Add memory budget

jeromekelleher · jeromekelleher · commit 526cce1e81d6 · 2024-03-20T23:37:52.000Z
diff --git a/bio2zarr/cli.py b/bio2zarr/cli.py
@@ -109,6 +109,13 @@ def mkschema(if_path):
         "schema tuning."
     ),
 )
+@click.option(
+    "-M",
+    "--max-memory",
+    type=int,
+    default=None,
+    help="An approximate bound on overall memory usage in megabytes",
+)
 @worker_processes
 def encode(
     if_path,
@@ -118,6 +125,7 @@ def encode(
     chunk_length,
     chunk_width,
     max_variant_chunks,
+    max_memory,
     worker_processes,
 ):
     """
@@ -132,6 +140,7 @@ def encode(
         chunk_width=chunk_width,
         max_v_chunks=max_variant_chunks,
         worker_processes=worker_processes,
+        max_memory=max_memory,
         show_progress=True,
     )
 
diff --git a/bio2zarr/core.py b/bio2zarr/core.py
@@ -180,7 +180,7 @@ def __init__(self, worker_processes=1, progress_config=None):
             self.executor = cf.ProcessPoolExecutor(
                 max_workers=worker_processes,
             )
-        self.futures = []
+        self.futures = set()
 
         set_progress(0)
         if progress_config is None:
@@ -219,7 +219,19 @@ def _update_progress_worker(self):
         logger.debug("Exit progress thread")
 
     def submit(self, *args, **kwargs):
-        self.futures.append(self.executor.submit(*args, **kwargs))

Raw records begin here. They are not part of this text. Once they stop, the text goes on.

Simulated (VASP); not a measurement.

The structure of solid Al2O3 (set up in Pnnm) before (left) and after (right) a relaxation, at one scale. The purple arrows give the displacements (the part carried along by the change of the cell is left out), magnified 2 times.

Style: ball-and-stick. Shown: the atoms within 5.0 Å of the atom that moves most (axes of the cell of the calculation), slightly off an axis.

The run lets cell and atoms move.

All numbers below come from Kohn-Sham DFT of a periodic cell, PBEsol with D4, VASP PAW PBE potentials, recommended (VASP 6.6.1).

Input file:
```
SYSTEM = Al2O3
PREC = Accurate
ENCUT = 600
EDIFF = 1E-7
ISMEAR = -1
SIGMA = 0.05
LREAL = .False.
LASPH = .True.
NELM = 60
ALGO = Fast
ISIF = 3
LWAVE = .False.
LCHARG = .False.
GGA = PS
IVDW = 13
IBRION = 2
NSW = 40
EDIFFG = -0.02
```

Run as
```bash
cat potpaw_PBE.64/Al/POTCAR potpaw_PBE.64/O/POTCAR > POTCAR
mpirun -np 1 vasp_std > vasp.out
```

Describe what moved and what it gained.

+        future = self.executor.submit(*args, **kwargs)
+        self.futures.add(future)
+        return future
+
+    def wait_for_completed(self, timeout):
+        done, not_done = cf.wait(self.futures, timeout, cf.FIRST_COMPLETED)
+        for future in done:
+            exception = future.exception()
+            # TODO do the check for BrokenProcessPool here
+            if exception is not None:
+                raise exception
+        self.futures = not_done
+        return done
 
     def results_as_completed(self):
         for future in cf.as_completed(self.futures):
diff --git a/bio2zarr/vcf.py b/bio2zarr/vcf.py
@@ -48,7 +48,7 @@ def display_number(x):
 
 
 def display_size(n):
-    return humanfriendly.format_size(n)
+    return humanfriendly.format_size(n, binary=True)
 
 
 @dataclasses.dataclass
@@ -1289,6 +1289,7 @@ class EncodingWork:
     func: callable
     start: int
     stop: int
+    memory: int = 0
 
 
 class VcfZarrWriter:
@@ -1478,7 +1479,17 @@ def encode(
         worker_processes=1,
         max_v_chunks=None,
         show_progress=False,
+        max_memory=None,
     ):
+        if max_memory is None:
+            # Unbounded
+            max_memory = 2**63
+        else:
+            # Value is specified in Mibibytes
+            max_memory *= 2**20
+
+        # TODO this will move into the setup logic later when we're making it possible
+        # to split the work by slice
         num_slices = max(1, worker_processes * 4)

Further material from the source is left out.